214. Rangasthalam; movie review

RANGASTHALAM
Cert 12A
170 mins
BBFC advice: Contains moderate violence, injury detail, threat, suicide references

Just when I thought that Indian movies were coming down to sensible lengths, along comes a near-three-hour masala.
And, whatever the merits of Rangasthalam, its length is its undoing.
Ironically, its final 30 minutes are arguably the highlight of Sukumar's film but, by the time it reached its crescendo, my bum was numb and my eyelids were drooping.
Of course, I can see why there has been such acclaim for Rangasthalam and its charismatic lead, played by Ram Charan.
His character, Chittu is a village engineer who is hard of hearing and charms with his extreme knee-jerk reactions to almost every scenario from love to violence.
Much of the film is focused on his courting of a beautiful local girl (Samantha Akkineni) and the misunderstandings sparked by his poor hearing.
This lovey-doveyness is counter-balanced by vicious politics surrounding the unopposed president of the village (Jagapathi Babu).
His demands for fines and over-payment of loan interest, leads to some of the villagers killing themselves and if anyone speak out against him and his henchmen, they can expect to lose their lives too.
Aadhi plays Chittu's more thoughtful brother who wants to take on the system intellectually rather than with a bang over the heard.
However, he soon learns that violence is the only language the president and his acolytes understand.
Rangasthalam scores in terms of its vibrancy - the song and dance numbers are lavish and brilliantly choreographed and colour oozes from every pore of the movie.
And it builds into a finale which offers some big surprises.
After appearing to be a solid family movie throughout, its finale suprises, not only in its twists but also with its violence.

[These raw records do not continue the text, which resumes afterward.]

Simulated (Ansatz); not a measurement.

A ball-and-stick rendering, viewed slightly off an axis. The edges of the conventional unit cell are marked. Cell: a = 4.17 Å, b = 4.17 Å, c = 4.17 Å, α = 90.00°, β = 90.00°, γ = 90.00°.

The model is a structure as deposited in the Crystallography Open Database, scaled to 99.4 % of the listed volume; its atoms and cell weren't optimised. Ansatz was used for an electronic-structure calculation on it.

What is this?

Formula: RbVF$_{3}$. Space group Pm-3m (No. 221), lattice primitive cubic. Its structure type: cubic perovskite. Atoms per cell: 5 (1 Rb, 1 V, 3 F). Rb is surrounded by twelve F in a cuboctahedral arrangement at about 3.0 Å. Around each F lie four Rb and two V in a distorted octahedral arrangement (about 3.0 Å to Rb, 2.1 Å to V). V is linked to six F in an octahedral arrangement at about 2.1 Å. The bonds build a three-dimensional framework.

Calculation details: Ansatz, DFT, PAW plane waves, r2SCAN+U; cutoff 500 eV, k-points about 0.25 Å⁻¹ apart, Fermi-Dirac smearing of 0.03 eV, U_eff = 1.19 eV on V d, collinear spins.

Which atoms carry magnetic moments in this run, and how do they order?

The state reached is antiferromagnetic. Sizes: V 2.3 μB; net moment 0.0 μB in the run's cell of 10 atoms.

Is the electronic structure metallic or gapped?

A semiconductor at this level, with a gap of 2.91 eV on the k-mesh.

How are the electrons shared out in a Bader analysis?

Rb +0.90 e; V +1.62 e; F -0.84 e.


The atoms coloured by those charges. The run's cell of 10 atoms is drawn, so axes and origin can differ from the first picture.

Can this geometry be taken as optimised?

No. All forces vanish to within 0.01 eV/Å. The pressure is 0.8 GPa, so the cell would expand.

Reasons to watch: The vibrant performance of Ram Charan
Reasons to avoid: It is way too long

Laughs: A couple of chuckles
Jumps: None
Vomit: None
Nudity: None
Overall rating: 7/10


Director quote - Sukumar: "Ram Charan and Samantha had never lived in a village before they shot for the but it didn’t take them too long to get into the skin of their character. Ram Charan was so comfortable wearing a lungi that I was convinced that he became Chitti Babu the moment he arrived on the sets."

The big question - Are India's poor really exploited as badly as this?